St. Jerome says that the very fact of the heretics forming a Church apart from the Roman Church, is a proof, of itself, that they are followers of error, and disciples of the devil, described by the Apostle, as "giving heed to spirits of error and doctrines of devils" (I. Tim iv. 1). The Lutherans and Calvinists say, just as the Donatists did before them, that the Catholic Church preserved the true faith down to a certain period - some say to the third, some to the fourth, some to the fifth century - but that after that the true doctrine was corrupted, and the spouse of Christ became an adulteress. This supposition, however, refutes itself; for, granting that the Roman Catholic Church was the Church first founded by Christ, it could never fail, for our Lord himself promised that the gates of hell never should prevail against it: "I say unto you that you are Peter, and on this Rock I will build my church, and the gates of hell shall not prevail against it" (Matt. 16:18). It being certain, then, that the Roman Catholic Church was the true one, as Gerard, one of the first ministers of Luther, admits (Gerard de Eccles. cap. 11, sec. 6) it to have been for the first five hundred years, and to have preserved the Apostolic doctrine during that period, it follows that it must always have remained so, for the spouse of Christ as St. Cyprian says, could never become an adulteress.

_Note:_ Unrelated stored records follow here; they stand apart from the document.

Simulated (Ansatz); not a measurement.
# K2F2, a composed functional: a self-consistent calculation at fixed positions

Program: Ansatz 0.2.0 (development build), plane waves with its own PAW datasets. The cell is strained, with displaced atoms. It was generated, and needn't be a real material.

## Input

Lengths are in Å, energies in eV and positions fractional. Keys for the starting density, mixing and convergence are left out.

Contrary to what might be asserted by the false notion of ecumenism as some have sought to promote, the Church does not seek her unity from those outside the Church. She already has unity! For this reason we say in the creed "I believe in One, Holy, Catholic and Apostolic Church". The Church is one in her faith, government and sacraments. She has no need of those outside the Church. It’s they who need to come to the ark of Salvation. This household (The Church), the Holy Spirit designates and points out in the Psalms, saying, "God, who maketh men to dwell with one mind in a house" (Psalms 68:6). In the house of God, in the church of Christ, men dwell with one mind and continue in concord and simplicity. When a person leaves the Church by heresy he is to be regarded as a "heathen and a publican" according to Christ (Matt 18:17). He is not be regarded as having any unity in an of himself, but as having departed from the household of faith, that foundation and Pillar of truth (1 Timothy 3:15).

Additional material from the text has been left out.